Are deep links legal? Deep links are outgoing hyperlinks that do not lead to the front page of the hosting website. You may ask, what is the problem? That is how the Internet works, right? Initially, you would be right, as deep links were defeated in earlier copyright cases such as Ticketmaster v Microsoft and the famous Scottish case Shetland Times.
While the issue of deep links seems to have been solved for many years, I have been noticing that there seems to be a resurrection of deep links threats by commercial operators. It seems counter-intuitive to believe that the Web can operate without hyperlinks, and that in a lawyerly heaven we all need to ask permission to link into a page. However, there may be cases where companies may want to argue that incoming links deep within their sites is copyright infringement in some way or another. Witness the case reported in The Register, where Apple objected to a link posted in an online discussion forum to the PDF of the MacBook Pro manual. Their reason? Their email explains that:
"The Service Source manual for the MacBook Pro is Apple's intellectual property and is protected by U.S. copyright law. Linking to the manual on your website is an infringement of Apple's copyrights. We therefore must insist that you immediately take all necessary steps to remove the Service Source manual and any other Apple copyrighted material from your site and to prevent further unauthorized use or distribution of Apple intellectual property."
How can Apple even claim that linking to their manual is infringing their copyright? The problem is that the law has changed since the young and naive days of Ticketmaster and Shetland Times. I'm afraid that Andrew Orlowski is
yet again wrong (I'm losing count of the times he has misrepresented the law in his Register reports). The WIPO Copyright Treaty (
WCT) created a "new" right given to copyright owners called "

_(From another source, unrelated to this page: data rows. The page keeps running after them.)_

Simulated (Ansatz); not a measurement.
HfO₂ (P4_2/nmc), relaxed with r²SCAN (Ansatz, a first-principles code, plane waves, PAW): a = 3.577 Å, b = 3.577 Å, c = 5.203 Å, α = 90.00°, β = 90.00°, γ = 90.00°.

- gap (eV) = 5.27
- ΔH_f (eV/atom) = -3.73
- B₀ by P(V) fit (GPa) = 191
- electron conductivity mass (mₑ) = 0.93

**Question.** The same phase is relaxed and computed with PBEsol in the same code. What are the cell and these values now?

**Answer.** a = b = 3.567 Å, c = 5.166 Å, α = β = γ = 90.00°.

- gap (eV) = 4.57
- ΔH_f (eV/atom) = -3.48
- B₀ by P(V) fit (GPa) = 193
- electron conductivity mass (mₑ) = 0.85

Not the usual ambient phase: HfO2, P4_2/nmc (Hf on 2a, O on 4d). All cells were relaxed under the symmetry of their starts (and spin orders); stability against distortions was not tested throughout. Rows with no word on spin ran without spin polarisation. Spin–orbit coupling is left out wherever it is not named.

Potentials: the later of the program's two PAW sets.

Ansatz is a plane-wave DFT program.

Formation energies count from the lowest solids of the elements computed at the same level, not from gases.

making available to the public". Owners will have the exclusive right of "
making available to the public of their works in such a way that members of the public may access these works from a place and at a time individually chosen by them." Looking at some of the letters from owners, it seems like some lawyers believe that this right includes deep linking.
I completely disagree for many reasons. Firstly, the author has already made the work available to the public, what the referring page is doing is telling other people how to reach the work via a link; the work is already available online in a place and time chosen by the owner. Secondly, there seems to be a
reductio ad absurdum in the argument against deep links, as it would render the internet inoperable, and almost every single website in the world would be infringing copyright, opening the gates for unlimited claims by everyone against everyone else. If this argument held, bookmarks, favourites and search engine results would be infringing as well.
There has been a successful deep linking case after the two mentioned, and this is the Danish case of
Danish Newspaper Publishers' Association v Newsbooster. The case was that a news service called Newsbooster was linking and extracting paragraphs from Danish newspapers. This is different to the above argument for several reasons, but in this case the court ruled not under copyright, but based on the European Database right, ruling that the links consisted of unlawful extraction of data.
I think that this is still an open legal question, but I am highly sceptical of the copyright argument. By the way, the forum in the Apple case has
changed the link since then, evidence that threatening letters work.